James L. Nuzzo's avatar

Great essay, Janice. Thank you for conducting this important historical research.

Grant A. Brown's avatar

The framing of the issue is deceptive.

Nobody has a "right" to a credit card.

PGH's avatar

Kudos on this thoroughly researched piece, Dr. Fiamengo. We need more responsible analysis from scholars such as yourself to combat this longstanding feminist agenda of boldly lying to weaponize victimhood in the favor of women. This reminds me of other tactics feminists have used to assert their “alternative truths,” such as the thoroughly dishonest claims of a wage gap, and the even more blatantly outrageous claim that the “rule of thumb” referred to laws allowing men to beat their wives with implements that did not exceed the width of their thumb. The actual rule of thumb referred to conventions between buyers and sellers in a time before many measurements were strictly codified and standardized, but feminists saw this as an opportunity to assert sexism over truth. Why should we be surprised? That’s their specialty.

Michael K.'s avatar

In order for men and boys to be disenfranchised and mistreated decade after decade, females must be maintained in a constant state of aggrieved rage against men and the (nonexistent) patriarchy.

Likewise, men must be maintained in a constant state of embarrassment and guilt. This is how the gynarchic Sistem is kept in stasis.

Thus, the routine lying of feminists and their organizations to ensure those emotional conditions remain constant.

kelly's avatar

Thank you Janice, for debunking yet another Feminist "old wive's tale" (can't help myself with that figure of speech!). I started school in the mid 1960's and typical for the time (not unlike now) there were many female teachers, married and unmarried. Amongst my near neighbours, there was a combination of stay at home mothers and working mothers. Single parent families were very rare in our acquaintance. Reflecting back to that time, I do not recall ever having the sense that these women were being oppressed by the male half of the population.

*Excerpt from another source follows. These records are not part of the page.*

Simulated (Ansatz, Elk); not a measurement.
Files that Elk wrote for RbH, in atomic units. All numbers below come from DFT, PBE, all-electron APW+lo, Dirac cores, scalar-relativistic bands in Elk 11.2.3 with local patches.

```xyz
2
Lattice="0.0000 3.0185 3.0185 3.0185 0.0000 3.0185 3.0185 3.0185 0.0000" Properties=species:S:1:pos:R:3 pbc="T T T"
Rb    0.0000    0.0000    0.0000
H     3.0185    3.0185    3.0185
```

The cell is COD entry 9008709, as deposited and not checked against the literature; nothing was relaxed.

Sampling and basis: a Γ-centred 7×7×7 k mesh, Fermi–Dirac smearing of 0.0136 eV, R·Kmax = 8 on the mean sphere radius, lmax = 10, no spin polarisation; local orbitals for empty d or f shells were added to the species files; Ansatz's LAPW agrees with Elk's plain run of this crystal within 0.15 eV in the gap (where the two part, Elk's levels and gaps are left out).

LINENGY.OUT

It is wearying to contemplate the length and breath feminists will go to vilify "the patriarchy", and the readiness with which media take up their cause. On the latter, it's distressing to be reminded yet again of the extent of the feminist control of the dissemination of "information". Combine that with a public who are increasingly unlikely to question the received wisdom (ideas get more entrenched the more time passes, and people are distracted to an increasing degree), and here we are.

David G,'s avatar

My best friend's mother was director of personnel (Human Resources) during the 60's and hired me to work at the bank as a messenger in 1972. She certainly had credit cards in her name, a house,, car and other items in her name by then.